Depending on your version of Windows and how you installed it – or whether it came with your computer – there are a number of different ways to reinstall Windows.

Before Reinstalling Windows

The process of reinstalling Windows will erase all the data on your computer. Your files, the programs you’ve installed, and the settings you’ve configured on your computer will be wiped out. (Note that, if you use the Refresh feature in Windows 8, your personal files will be kept.)

Before reinstalling Windows, you should make backup copies of all your personal data – of course, you should always have up-to-date backup copies anyway, because hard drives could fail at any time. However, when you reinstall Windows, these backup copies will be the only copies. Ensure you have up-to-date backups of all your important files before continuing.

Read More: Checklist Guide for Reinstalling Windows

Refreshing and Resetting on Windows 8 or 10

If you’re using Windows 8 or 10, reinstalling Windows is easier than ever. Instead of installing from a Windows disc or activating a recovery partition, you can use the Refresh your PC or Reset your PC options built into Windows. These options will quickly reinstall Windows for you, automatically saving and restoring your data and not asking any questions during installation.

Read More: Everything You Need to Know About Refreshing and Resetting Your Windows 8 or 10 PC


Your Computer Came With Windows

if your computer came with Windows, the easiest way to get it back to its factory default state is by using its recovery partition. You can also use recovery discs – computers generally don’t come with recovery discs anymore, but you may have been asked to burn the discs when you set up your computer.

To use your computer’s recovery partition, restart your computer and press the key that appears on-screen during the start-up process. If you don’t see this key, consult your computer’s manual (or use Google) to find the necessary key for your specific model of computer.

To use recovery discs, insert the first disc into your computer’s disc drive and restart your computer. You should see the recovery environment appear. (If it doesn’t, you’ll need to change the boot order in your computer’s BIOS so the computer boots from the disc drive.)
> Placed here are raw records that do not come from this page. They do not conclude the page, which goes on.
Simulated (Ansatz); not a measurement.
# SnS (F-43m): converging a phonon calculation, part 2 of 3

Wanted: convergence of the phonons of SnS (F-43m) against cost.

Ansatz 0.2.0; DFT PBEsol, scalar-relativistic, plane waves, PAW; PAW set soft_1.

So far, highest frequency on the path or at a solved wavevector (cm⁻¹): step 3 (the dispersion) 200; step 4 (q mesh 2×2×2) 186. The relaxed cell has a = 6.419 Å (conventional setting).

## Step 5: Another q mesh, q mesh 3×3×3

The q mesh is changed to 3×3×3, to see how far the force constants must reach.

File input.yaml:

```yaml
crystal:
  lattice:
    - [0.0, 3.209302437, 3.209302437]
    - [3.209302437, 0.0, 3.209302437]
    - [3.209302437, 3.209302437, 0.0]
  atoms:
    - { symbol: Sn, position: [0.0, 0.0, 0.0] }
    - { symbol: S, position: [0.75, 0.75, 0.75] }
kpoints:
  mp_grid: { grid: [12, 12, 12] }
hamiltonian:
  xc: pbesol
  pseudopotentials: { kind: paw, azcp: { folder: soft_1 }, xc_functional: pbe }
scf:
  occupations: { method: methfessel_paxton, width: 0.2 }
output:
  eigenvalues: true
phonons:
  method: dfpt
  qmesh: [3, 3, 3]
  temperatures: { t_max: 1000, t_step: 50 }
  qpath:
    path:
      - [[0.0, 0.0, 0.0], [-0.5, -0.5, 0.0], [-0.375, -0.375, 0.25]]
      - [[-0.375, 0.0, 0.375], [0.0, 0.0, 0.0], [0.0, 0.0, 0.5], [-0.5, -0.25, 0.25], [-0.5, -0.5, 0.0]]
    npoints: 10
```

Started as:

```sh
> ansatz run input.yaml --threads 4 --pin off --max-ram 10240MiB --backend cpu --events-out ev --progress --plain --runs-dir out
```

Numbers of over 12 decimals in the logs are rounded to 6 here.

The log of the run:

You should now be in the recovery environment. With a few clicks, you can instruct your computer to reset itself back to its factory default state. You’ll have to set up your computer like you did when you first acquired it, providing a username, reinstalling your programs, and configuring it.

You Installed Windows or Upgraded Your Computer’s Version of Windows

If you installed Windows yourself or installed a new version of Windows on a computer that came with an older version of Windows, you’ll have a Windows installation disc lying around. You can use that Windows installation disc to reinstall Windows. (Some geeks also like doing this on computers that come with Windows to perform a fresh installation, getting rid of the junk software preinstalled by computer manufacturers.)

First, insert the Windows installation disc into your computer’s disc drive and restart your computer. You should see the Windows installer appear. (If it doesn’t, you’ll need to change the boot order in your computer’s BIOS so the computer boots from the CD or DVD drive.)

If your computer doesn’t include a physical disc drive, you can use the Windows 7 USB/DVD Download Tool to place the Windows installation files on a USB drive (this method works with both Windows 7 and Windows 8 or 10.)


Complete the installation process, answering all the questions and providing your Windows product key. Once you’re done, you’ll need to install the hardware drivers for your computer’s hardware and all your favorite software.

If you frequently reinstall Windows 7, or install it on many computers, you may want to create a customized Windows 7 installation disc.

Reinstalling Windows used to be scarier, but the days of manually loading SATA drivers and using a text-mode environment to reinstall Windows XP are behind us. Reinstalling Windows – or restoring from a factory partition – is very simple, especially with Windows 8.

Chris Hoffman is a technology writer and all-around computer geek. He's as at home using the Linux terminal as he is digging into the Windows registry. Connect with him on Google+.

  • Published 01/10/13

Comments (11)

  1. Romberry

    Chris, you wrote “The process of reinstalling Windows will erase all the data on your computer. Your files, the programs you’ve installed, and the settings you’ve configured on your computer will be wiped out.” And if you do a reinstall in the way you’ve outlined, that’s correct, But there are other ways. I refer you and HTG readers to Fred Langa, former editor of (long defunct) Windows Magazine, publisher of The Langa List and for several years now part of Windows Secrets.

    It is possible to do a no-reformat, non-destructive total reinstallation of Windows XP, Windows Vista and Windows 7 without damaging your user accounts, data, installed programs, or system drivers. You keep everything…just with a totally fresh reinstallation of Windows.

    The article Fred first wrote about this method was for Windows XP and appeared in Information Week in June of 2006. See “Langa Letter: XP’s No-Reformat, Nondestructive Total-Rebuild Option” at Information Week here:

    There is a later article that covers the procedure for Windows 7 that Fred wrote for Windows Secrets. (Windows Vista works the same way.) See “Win7’s no-reformat, nondestructive reinstall” at Windows Secrets here:

    Users will either need installation media that has the same service pack level as the OS they are reinstalling, or they’ll need to roll back the service packs on the target machines to match their installation media. (You really don’t want to do a reinstall a mismatch between the current OS and the installation media service packs. I tried it once just to see and the results were…well…interesting, and not in a good way.)

    There are some really big advantages to the no-reformat, non-destructive reinstallation method, chief among them the fact that you don’t have to hunt for drivers or spend hours reinstalling all of your programs and customizations. Beginners are often in for a real shock when they find out that reinstalling the OS in the standard way that wipes everything out is just the first step. (I’m sure you’ve heard the “Where did all my file and programs go?” lament from beginners who didn’t understand that a reformat/reinstall wipes everything.)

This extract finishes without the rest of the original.